From Brennan Center for Justice
After a white supremacist gunman walked into a crowded Walmart and killed 22 people in early August, Democratic presidential candidates and members of Congress have made addressing white nationalist terrorism a priority for federal law enforcement. This is a necessary and welcome development considering this threat hasn’t been taken seriously enough by federal, state, or local law enforcement across the nation. Unfortunately, many of the policy and legislative proposals would strengthen directly and indirectly a counterterrorism framework known as countering violent extremism (CVE).
While federal law enforcement agencies involved in CVE paint the program as a community outreach initiative dedicated to stopping people from becoming violent extremists, the reality is that these programs, which are based on junk science, have proven to be ineffective, discriminatory, and divisive. Here’s what you need to know about the dangers of CVE programs and why the framework should be abandoned rather than rehabilitated.

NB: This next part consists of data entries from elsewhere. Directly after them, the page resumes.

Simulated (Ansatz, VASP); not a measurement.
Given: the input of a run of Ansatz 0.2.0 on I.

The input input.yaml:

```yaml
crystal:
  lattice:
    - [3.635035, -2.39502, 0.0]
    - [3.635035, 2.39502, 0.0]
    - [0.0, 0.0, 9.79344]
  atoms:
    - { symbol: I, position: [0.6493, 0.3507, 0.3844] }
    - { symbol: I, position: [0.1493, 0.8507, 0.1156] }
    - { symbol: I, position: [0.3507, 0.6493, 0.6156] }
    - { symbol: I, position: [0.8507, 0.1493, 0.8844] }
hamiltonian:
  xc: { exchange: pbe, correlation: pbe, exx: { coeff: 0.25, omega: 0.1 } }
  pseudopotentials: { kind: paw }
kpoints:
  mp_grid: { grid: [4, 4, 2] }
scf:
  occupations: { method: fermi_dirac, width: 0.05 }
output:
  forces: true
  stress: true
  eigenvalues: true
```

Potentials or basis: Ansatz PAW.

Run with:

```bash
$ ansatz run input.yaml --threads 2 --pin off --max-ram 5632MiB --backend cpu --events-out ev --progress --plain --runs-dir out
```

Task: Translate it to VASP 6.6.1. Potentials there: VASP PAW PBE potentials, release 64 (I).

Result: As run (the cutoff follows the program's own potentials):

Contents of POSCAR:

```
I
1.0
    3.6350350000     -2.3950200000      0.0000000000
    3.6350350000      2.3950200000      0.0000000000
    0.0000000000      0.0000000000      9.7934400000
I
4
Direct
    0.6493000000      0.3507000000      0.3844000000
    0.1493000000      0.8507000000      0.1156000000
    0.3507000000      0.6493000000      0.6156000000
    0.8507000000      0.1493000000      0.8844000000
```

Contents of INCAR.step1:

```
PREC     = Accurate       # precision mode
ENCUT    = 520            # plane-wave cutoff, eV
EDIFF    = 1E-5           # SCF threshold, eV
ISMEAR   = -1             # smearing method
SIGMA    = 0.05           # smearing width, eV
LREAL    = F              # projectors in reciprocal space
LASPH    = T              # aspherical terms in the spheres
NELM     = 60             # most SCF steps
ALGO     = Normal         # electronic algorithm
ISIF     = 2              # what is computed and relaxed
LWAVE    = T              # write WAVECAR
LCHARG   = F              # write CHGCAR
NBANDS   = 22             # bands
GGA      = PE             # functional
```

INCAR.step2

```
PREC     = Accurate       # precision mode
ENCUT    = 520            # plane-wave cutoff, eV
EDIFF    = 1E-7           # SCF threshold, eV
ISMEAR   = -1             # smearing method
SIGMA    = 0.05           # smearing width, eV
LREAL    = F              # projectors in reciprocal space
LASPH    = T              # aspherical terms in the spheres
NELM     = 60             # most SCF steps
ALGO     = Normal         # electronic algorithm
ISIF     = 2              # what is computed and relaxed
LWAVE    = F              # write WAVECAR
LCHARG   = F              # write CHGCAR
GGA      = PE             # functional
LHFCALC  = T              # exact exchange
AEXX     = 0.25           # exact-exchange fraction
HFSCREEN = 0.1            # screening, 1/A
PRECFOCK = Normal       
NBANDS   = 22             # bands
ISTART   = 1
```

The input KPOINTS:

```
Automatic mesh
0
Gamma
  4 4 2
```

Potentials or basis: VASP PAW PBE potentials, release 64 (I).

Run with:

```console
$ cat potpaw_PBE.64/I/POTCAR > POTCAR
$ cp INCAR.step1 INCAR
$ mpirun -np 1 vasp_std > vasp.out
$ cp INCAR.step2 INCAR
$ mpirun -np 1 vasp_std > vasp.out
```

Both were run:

What is the countering violent extremism program?
CVE is a counterterrorism strategy that recruits community leaders, social workers, teachers, and public health providers ostensibly to assist the government in identifying individuals that may be “at risk” of becoming violent extremists. But the idea that there are predictive risk indicators has been discredited by decades of scholarly research. They have been targeted almost exclusively at Muslims and employ spurious criteria, such as religiosity and political activism and vague feelings of alienation, as proxies for violent tendencies.